The Eightfold Path to the Calculus of Constructions

Has a dog Buddha-nature?

This is the most serious question of all.

If you say yes or no,

You lose your own Buddha-nature.

— from Chapter 1 of the Gateless Gate

In the beginning, there was nothing.

Then Alonzo Church came and said, “Let there be:”

variable [x]
a symbol or string of symbols that represents a particular value
λ-abstraction [(λx.E)]
a function on the λ-term E, with the variable x bound to E
application [(E F)]
applying the λ-term E to the argument F

And thus all three and only they attained λ-nature (i.e., are valid λ-terms).

Whence cometh these λ-terms?

Consider the noble function f(x) = x^3 + 1. We note that the name f is illusory and thus we can rewrite the same function as x \mapsto x^3 + 1. A λ-abstraction then is simple another way of writing this expression:

(\lambda x\;.\;x^3 + 1)

This is not a trivial transformation, however, as this also binds the variable x to the λ-term x^3 + 1. Their destinies are forever intertwined within their confining parentheses and hence the expression (\lambda y\;.\;((\lambda x \;.\; x^2)\; y+1)) is equivalent to (\lambda x\;.\;((\lambda x \;.\; x^2)\; x+1)) even though the variables have the same names.

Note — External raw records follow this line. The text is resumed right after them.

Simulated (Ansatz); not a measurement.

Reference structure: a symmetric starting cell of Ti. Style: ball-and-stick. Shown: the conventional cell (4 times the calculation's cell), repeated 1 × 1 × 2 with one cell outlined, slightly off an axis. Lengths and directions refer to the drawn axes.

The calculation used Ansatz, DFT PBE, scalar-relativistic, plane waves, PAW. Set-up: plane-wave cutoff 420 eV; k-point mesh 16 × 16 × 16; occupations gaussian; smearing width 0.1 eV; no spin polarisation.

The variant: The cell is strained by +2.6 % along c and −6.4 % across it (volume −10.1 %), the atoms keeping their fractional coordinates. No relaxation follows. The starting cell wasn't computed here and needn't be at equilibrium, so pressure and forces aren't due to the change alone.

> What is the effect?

To keep the expressions as elegant as possible, we shall adopt the following rules:

  1. Application is left-associative: (E \; F \; G) is equivalent to ((E \; F) \; G)
  2. The outermost parentheses are omitted: write \lambda x . x over (\lambda x . x)
  3. The term in a λ-abstraction extends up until a same-level closing parenthesis is found: (\lambda x . (\lambda y.E) \; F) is equivalent to \lambda x.((\lambda y.E) \; F), not (\lambda x . (\lambda y.E)) \; F
  4. Successive λ-abstractions can be combined under a single λ: \lambda x.\lambda y.\lambda z.E is equivalent to \lambda xyz.E.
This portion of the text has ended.